DRA vs. Device Plugins
It’s starting to become a popular idea to use DRA for Networking. This isn’t necessarily groundbreaking for networking in Kubernetes, you know, we do use hardware devices for networking, and indeed people have been using Kubernetes device plugins to achieve this for networking. And in fact, the SR-IOV network operator which is maintained by folks in the Network Plumbing Working Group (NPWG) uses device plugins to allocate high performance NICs to pods in Kubernetes. You, however, won’t be surprised to hear that there was a community get together at the Nvidia HQ in California to form a working group which came up with the device plugin spec, back in 2018, I attended because, well, I’m a Kubernetes networking guy and I was also interested in making sure my pods wind up on nodes with available hardware resources for specialized and high performance networking.
So – why now is DRA becoming popular? Well, device plugins did “get ‘er done” – but, they are limited, at the end of the day, device plugins basically require that you have a daemon running on each node and advertise the availability of nodes to the Kubelet, basically as a simple counter, like, chartek.io/toaster=5
if you’ve got 5 smart toasters connected to your node. Your daemon would realize one has been used and decrement the counter. With DRA – we can have much richer expression of those toasters.

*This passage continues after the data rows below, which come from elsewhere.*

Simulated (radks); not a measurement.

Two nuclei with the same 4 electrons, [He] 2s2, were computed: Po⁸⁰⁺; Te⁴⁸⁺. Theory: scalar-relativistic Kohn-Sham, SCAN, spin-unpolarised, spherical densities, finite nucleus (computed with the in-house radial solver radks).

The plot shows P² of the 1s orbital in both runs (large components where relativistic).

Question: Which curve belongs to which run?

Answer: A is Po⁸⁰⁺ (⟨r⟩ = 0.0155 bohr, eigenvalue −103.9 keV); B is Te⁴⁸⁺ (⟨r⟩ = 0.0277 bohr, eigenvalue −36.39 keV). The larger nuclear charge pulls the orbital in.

Now imagine, you’ve got a variety of toasters. So, it’s like… Just saying 5 toasters isn’t enough. Now you want to be able to use a toaster that has a bagel function, or one with computer vision to analyze your bread type, and actually, there’s even toasters that will toast a gosh dang hot dog.

Now here’s the thing – if you need to divvy up those resources, and share that technology between multiple pods… You can do that with DRA. So if you’ve got a need to have a pod using the hot dog slot and one using the bun slot – you can do that. So, you could setup a resource class to divide the methods of your device, like so:
apiVersion: resource.k8s.io/v1beta1
kind: ResourceClass
metadata:
name: toaster-bun-slot
driverName: burntek.io/bun-toaster
---
apiVersion: resource.k8s.io/v1beta1
kind: ResourceClass
metadata:
name: toaster-hotdog-slot
driverName: burntek.io/hotdog-warmer
Whereas with device plugins – you kind of have to allocate the whole toaster.
This might seem ridiculous (because it is), but, there’s an entire effort dedicated to ensuring that hot dog toasters work with Kubernetes – I mean, there’s a whole effort dedicated to “Structured parameters for DRA”, which I believe is related to the idea of allocating multiple workloads to a GPU, like say you have a GPU with 48 gigs of VRAM, if one workload claims it – but it only uses 12 gigs of VRAM, well, the rest of the VRAM is kind of going to waste, so, you could allocate multiple.
Think of it this way…
Device plugins: Ask for a toaster, you get a toaster, that’s it.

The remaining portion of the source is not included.